A view of the Arch of Triumph in Palmyra, Syria, taken after its destruction by Isis in 2016 with a picture of the same view from 2014. Photograph: Joseph Eid/AFP/Getty Images

The Umayyad mosque is being repaired. Its minaret, which collapsed in 2013, is rising from the ground again, its 2,000 fragments having been surveyed and catalogued and laid out like an unmade jigsaw puzzle in the courtyard. This work is being funded by the Chechen government, for whatever political reasons. Chechnya’s president Ramzan Kadyrov has never been noted for his finer sensibilities, but those who have seen the restoration work say it is sympathetic to the old.

The Museum of Islamic Art at the Pergamon Museum in Berlin, whose collections include both a carved wooden room from Aleppo and a large piece of Umayyad Palace that was donated by the Ottoman Sultan Abdul Hamid II to Kaiser Wilhelm II, is also doing its bit. Its Syrian Heritage Initiative has collected an archive of 200,000 photographs of Syrian sites taken before the war in order to inform reconstruction. It has documented historic buildings and the damage they have suffered.

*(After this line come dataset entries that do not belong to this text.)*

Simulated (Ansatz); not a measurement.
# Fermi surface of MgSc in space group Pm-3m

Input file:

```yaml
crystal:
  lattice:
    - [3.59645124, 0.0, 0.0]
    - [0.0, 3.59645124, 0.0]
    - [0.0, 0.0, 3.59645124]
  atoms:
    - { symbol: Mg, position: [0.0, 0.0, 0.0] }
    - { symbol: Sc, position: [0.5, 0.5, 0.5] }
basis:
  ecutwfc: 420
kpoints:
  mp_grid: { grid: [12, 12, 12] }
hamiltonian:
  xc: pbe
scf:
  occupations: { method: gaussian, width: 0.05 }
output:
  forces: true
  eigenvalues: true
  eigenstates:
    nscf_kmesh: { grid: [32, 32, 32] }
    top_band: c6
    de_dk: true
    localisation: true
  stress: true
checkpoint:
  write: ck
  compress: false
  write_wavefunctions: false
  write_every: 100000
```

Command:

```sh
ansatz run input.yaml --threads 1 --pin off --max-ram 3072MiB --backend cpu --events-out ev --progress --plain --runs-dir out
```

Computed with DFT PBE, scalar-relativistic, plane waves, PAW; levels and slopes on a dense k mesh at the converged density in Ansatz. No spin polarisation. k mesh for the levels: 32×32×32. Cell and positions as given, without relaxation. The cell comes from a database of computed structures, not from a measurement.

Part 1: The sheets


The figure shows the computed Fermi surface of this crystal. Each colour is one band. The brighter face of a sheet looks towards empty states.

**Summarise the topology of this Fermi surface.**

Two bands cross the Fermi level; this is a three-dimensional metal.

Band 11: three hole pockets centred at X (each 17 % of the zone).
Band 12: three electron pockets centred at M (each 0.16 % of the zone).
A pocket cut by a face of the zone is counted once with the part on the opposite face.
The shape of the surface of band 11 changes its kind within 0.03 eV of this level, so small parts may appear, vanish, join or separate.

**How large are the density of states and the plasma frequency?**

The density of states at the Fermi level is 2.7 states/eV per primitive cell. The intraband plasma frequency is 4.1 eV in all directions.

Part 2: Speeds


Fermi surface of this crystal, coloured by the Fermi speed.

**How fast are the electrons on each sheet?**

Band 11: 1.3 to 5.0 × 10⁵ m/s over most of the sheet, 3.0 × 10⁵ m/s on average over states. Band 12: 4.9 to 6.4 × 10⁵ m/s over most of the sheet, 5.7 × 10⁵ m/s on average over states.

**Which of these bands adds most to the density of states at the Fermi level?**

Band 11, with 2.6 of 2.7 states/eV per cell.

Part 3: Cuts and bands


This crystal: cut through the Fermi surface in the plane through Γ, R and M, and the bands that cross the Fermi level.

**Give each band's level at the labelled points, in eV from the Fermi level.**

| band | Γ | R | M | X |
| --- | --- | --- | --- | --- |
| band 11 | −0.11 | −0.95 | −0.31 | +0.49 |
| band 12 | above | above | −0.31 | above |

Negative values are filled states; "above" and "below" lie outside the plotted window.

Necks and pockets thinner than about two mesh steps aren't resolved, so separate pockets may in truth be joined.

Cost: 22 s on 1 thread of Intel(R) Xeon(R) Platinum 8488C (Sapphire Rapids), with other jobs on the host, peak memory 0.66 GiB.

It is analysing the shapes and layouts of residential neighbourhoods, so that rebuilding might follow their patterns. It has invited Syrians to record stories of their lives and work. It has created a link, as it puts it, “between the international scientific community and the local people, the scientists sharing the historical knowledge and the local community sharing their memories on certain historic places”.

This work brings choices and debates, at their centre the difference between Palmyra and Aleppo. Palmyra has been the poster city for Syrian heritage – Boris Johnson, for example, when mayor of London, had a replica of its Arch of Triumph erected in Trafalgar Square “in defiance of the barbarians”. But, as beautiful as it was, the city as it stood before the civil war was partly a fiction created by archaeologists during the French mandate after the first world war. They cleared out the Arab homes that had been built in the ruins over centuries and re-erected fallen structures. They made a version of Palmyra that had never quite existed before.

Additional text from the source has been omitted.